County property tax hike ought to be a last resort

Published 9:29 am Monday, May 21, 2018

County Commission and its Finance Committee have spent some long hours this past week trying to carve out a budget for the next fiscal year — one that does not require a tax increase.
Complicating the decision is that this is an election year and many of the commissioners are up for re-election. Sometimes, the rallying cry feels like playing not to lose, rather than to win.
Budget time is never an easy time as there are always more needs plus wants than money. So the question for commissioners is: What would hurt more, raising taxes or reducing spending.
Increase taxes and property owners have less money to spend. Reduce spending, and less government money would be pumped into the economy.
Carter County doesn’t have a revenue problem. Tax revenues are at record levels. Property values are up. Construction is up, and the realty market has bounced back.
Yet, it’s not enough. One alternative is to dip into the reserve bucket as some commissioners have suggested. Incredibly, even after sucking money out of reserves, the budget is still coming up short.
One of the first items to get slashed is nonprofits, which are a perfect example of how once given, it’s tough to take away. Most are legitimate, such as the county’s volunteer fire departments and the Carter County Health Department. Most nonprofits provide needed services and add value to the community and, in some cases, save the county from spending tax dollars to provide these services. Some rely on the county’s largesse to balance their budgets and obtain matching grants from elsewhere.

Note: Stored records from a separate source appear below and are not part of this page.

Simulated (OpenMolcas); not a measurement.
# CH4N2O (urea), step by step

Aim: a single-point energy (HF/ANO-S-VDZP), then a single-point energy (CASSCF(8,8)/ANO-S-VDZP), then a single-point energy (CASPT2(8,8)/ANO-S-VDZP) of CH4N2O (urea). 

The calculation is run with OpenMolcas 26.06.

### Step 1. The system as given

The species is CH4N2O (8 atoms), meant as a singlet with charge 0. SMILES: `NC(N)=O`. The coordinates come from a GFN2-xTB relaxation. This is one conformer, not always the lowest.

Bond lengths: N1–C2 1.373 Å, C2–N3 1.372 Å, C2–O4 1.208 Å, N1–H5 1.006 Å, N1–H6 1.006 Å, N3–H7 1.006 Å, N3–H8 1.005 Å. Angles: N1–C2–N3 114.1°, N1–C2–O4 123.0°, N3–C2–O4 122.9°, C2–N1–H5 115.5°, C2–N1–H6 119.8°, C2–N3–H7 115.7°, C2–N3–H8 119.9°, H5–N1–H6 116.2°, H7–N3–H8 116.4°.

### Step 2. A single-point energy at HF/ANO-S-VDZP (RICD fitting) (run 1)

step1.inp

Education takes a large hunk of the county’s tax money. Also, to be included are law enforcement, the road department, and the various county offices — places where you buy auto tags, apply for business licenses, marriage licenses, register land purchases, offices of the courts, etc.
In the meantime, don’t ask taxpayers to allow you to raid their wallets without exhausting all other possibilities, including examining each office’s budget. For instance, one questionable purchase is a new sport utility vehicle for the County Highway Dept. at a cost of $55,000, which Supt. Roger Colbaugh admitted was not a necessity.
State law mandates that county government must perform certain services and functions, but it does not dictate to what extent. Considerable time needs to be spent in these scheduled meetings and upcoming public hearings on the budget to explore how much of reduced government taxpayers are comfortable living with. All the options and data need to be on the table so property owners and commissioners can make the best and most informed choice on how to move forward.
Meanwhile, our county is facing a cacophony of problems: an opioid epidemic that is placing strains on the county, jail and child protective services, an aging population, aging and crumbling infrastructure, outside competition for jobs and economic development and keeping up with new technology — all of which require capital. These needs at some point must be addressed, but commissioners should proceed with caution and care.
If commissioners have no recourse other than a tax hike, they need to go back to their districts — and before the August election — and explain it. However, increasing taxes on county residents ought to be a last resort.